Talking Points

It's not Russian propaganda to oppose Ukraine joining NATO

Some people in Washington are very upset that Sen. Josh Hawley (R-Mo.) doesn't think the United States should want Ukraine in NATO. This includes the White House, where Press Secretary Jen Psaki dismissed the lawmaker's concerns — that NATO membership would make the 100,000 thousand Russian troops along the Ukrainian border a much bigger U.S. problem than it is right now —  as "Russian misinformation" and "Russian talking points."

In another climate, this might be considered McCarthyism. Now it's just par for the course, part of nonsensical U.S. policy on Ukraine, which keeps the Eastern European nation in a weird limbo that guarantees neither U.S. defense of Ukraine nor peace for the United States.

"U.S. leaders insist on risking Ukraine now for the principle that we might defend it later," writes Defense Priorities' Ben Friedman, deploying U.S. forces to nearby nations though Ukraine is not a NATO member, as much of the foreign policy establishment would prefer, and we are not obligated to defend its borders from a Russian incursion. "Ending this absurd policy will do far more for Ukraine than stationing 3,000 troops in other countries," Friedman adds, to say nothing of being safer for the United States: Russia today is weaker than the old Soviet Union, which makes it less strategically important and a different kind of threat than it was during the Cold War, but it is still nuclear-armed. 

As for Hawley, he's no stranger to controversy. But weighing whether it advances any American national interest to take on a commitment to go to war over Ukraine is no hot take or wild conspiracy theory. Pledging ourselves to Ukraine would do more rather than less to make our peace and security dependent on Russian President Vladimir Putin's whim.

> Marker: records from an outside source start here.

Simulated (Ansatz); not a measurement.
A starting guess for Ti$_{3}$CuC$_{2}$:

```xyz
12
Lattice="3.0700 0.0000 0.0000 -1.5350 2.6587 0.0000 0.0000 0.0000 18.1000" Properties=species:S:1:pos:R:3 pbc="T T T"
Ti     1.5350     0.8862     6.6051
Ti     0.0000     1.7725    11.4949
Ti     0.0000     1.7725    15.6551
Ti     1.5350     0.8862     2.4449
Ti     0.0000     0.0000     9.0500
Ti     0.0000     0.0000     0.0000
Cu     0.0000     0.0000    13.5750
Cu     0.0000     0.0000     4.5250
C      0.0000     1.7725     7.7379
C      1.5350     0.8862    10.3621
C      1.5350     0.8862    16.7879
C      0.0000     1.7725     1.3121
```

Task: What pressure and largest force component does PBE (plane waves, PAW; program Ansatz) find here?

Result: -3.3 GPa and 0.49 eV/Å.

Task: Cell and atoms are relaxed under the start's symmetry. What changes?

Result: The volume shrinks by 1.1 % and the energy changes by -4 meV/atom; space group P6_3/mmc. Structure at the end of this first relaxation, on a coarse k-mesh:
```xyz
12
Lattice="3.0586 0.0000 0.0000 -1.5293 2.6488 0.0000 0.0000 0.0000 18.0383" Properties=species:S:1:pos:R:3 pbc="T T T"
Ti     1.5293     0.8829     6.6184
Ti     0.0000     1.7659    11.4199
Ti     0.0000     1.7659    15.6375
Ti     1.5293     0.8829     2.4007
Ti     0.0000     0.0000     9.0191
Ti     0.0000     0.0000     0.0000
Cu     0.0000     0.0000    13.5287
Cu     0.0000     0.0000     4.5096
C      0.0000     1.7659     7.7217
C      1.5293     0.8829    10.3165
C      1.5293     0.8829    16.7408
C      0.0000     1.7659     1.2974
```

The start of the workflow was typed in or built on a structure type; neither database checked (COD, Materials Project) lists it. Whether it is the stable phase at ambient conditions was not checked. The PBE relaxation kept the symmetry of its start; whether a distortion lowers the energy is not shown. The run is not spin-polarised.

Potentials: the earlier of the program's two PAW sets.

There are some marginal Putin fetishists on the right, and every anti-war movement contains voices who go too far in whitewashing the bad behavior of targeted foreign governments. But there's also rampant threat inflation among the real decision-makers in Washington and an inability to learn from the mistakes of the last two decades of futile wars, leaning on analogies to older conflicts instead.

However you label them, on this issue, Psaki is wrong, and Hawley is right: Admitting Ukraine into NATO would either be dangerous or reduce the alliance to a paper tiger at the expense of the American taxpayer — and, perhaps, the expense of our soldiers, too.